If the trier of fact is a jury and has been unable to reach a
unanimous verdict as to what the penalty shall be, the court shall
dismiss the jury and shall order a new jury impaneled to try the
issue as to what the penalty shall be. If the new jury is unable to
reach a unanimous verdict as to what the penalty shall be, the court
in its discretion shall either order a new jury or impose a
punishment of confinement in the state prison for a term of 15 years
to life.
(g) Evidence presented at any prior phase of the trial, including
any proceeding under a plea of not guilty by reason of insanity
pursuant to Section 1026, shall be considered at any subsequent phase
of the trial, if the trier of fact of the prior phase is the same
trier of fact at the subsequent phase.
(h) In the proceeding on the question of penalty, evidence may be
presented by both the people and the defendant as to any matter
relevant to aggravation, mitigation, and sentence, including, but not
limited to, the nature and circumstances of the present offense, any
prior felony conviction or convictions whether or not such
conviction or convictions involved a crime of violence, the presence
or absence of other criminal activity by the defendant which involved
the use or attempted use of force or violence or which involved the
express or implied threat to use force or violence, and the defendant'
s character, background, history, mental condition, and physical
condition.
However, no evidence shall be admitted regarding other criminal
activity by the defendant which did not involve the use or attempted
use of force or violence or which did not involve the express or
implied threat to use force or violence. As used in this section,
criminal activity does not require a conviction.
However, in no event shall evidence of prior criminal activity be
admitted for an offense for which the defendant was prosecuted and
acquitted. The restriction on the use of this evidence is intended to
apply only to proceedings pursuant to this section and is not
intended to affect statutory or decisional law allowing such evidence
to be used in any other proceedings.
Except for evidence in proof of the offense or the prior prison
term for murder of the first or second degree which subjects a
defendant to the punishment of life without the possibility of
parole, no evidence may be presented by the prosecution in
aggravation unless notice of the evidence to be introduced has been
given to the defendant within a reasonable period of time as
determined by the court, prior to trial. Evidence may be introduced
without such notice in rebuttal to evidence introduced by the
defendant in mitigation.
In determining the penalty, the trier of fact shall take into
account any of the following factors if relevant:
(1) The circumstances of the crime of which the defendant was
convicted in the present proceeding and the existence of the prior
prison term for murder.
(2) The presence or absence of criminal activity by the defendant
which involved the use or attempted use of force or violence or the
express or implied threat to use force or violence.

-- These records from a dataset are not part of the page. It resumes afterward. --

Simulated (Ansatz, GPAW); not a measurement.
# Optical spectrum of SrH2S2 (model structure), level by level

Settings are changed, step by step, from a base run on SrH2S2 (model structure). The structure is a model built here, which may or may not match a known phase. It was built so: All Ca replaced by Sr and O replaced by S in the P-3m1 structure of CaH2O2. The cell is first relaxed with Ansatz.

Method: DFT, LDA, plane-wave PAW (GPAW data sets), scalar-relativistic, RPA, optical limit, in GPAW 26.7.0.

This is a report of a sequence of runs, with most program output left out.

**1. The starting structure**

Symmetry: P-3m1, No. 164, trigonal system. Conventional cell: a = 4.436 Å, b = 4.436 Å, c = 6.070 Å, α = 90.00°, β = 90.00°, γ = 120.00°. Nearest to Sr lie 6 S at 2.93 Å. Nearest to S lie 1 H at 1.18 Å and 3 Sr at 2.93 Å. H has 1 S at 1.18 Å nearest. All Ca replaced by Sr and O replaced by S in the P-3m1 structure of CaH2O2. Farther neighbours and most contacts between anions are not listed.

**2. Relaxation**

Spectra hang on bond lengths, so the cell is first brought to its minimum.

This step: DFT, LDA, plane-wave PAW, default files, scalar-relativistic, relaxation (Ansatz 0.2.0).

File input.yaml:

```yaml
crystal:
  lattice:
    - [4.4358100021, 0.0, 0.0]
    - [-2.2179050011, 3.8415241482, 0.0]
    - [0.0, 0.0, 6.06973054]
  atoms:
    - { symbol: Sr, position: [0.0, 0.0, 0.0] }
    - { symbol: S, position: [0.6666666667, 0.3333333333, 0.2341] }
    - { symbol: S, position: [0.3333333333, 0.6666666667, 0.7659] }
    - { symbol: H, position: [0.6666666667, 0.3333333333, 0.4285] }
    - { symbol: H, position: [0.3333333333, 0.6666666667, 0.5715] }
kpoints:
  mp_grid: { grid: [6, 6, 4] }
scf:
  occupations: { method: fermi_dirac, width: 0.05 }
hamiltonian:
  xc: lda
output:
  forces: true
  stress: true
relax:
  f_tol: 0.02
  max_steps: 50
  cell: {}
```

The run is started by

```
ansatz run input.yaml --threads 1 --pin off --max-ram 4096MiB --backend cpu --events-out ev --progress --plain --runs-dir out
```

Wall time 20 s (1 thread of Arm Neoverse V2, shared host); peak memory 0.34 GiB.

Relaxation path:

(3) The presence or absence of any prior felony conviction.
(4) Whether or not the offense was committed while the defendant
was under the influence of extreme mental or emotional disturbance.
(5) Whether or not the victim was a participant in the defendant's
homicidal conduct or consented to the homicidal act.
(6) Whether or not the offense was committed under circumstances
which the defendant reasonably believed to be a moral justification
or extenuation for his or her conduct.
(7) Whether or not the defendant acted under extreme duress or
under the substantial domination of another person.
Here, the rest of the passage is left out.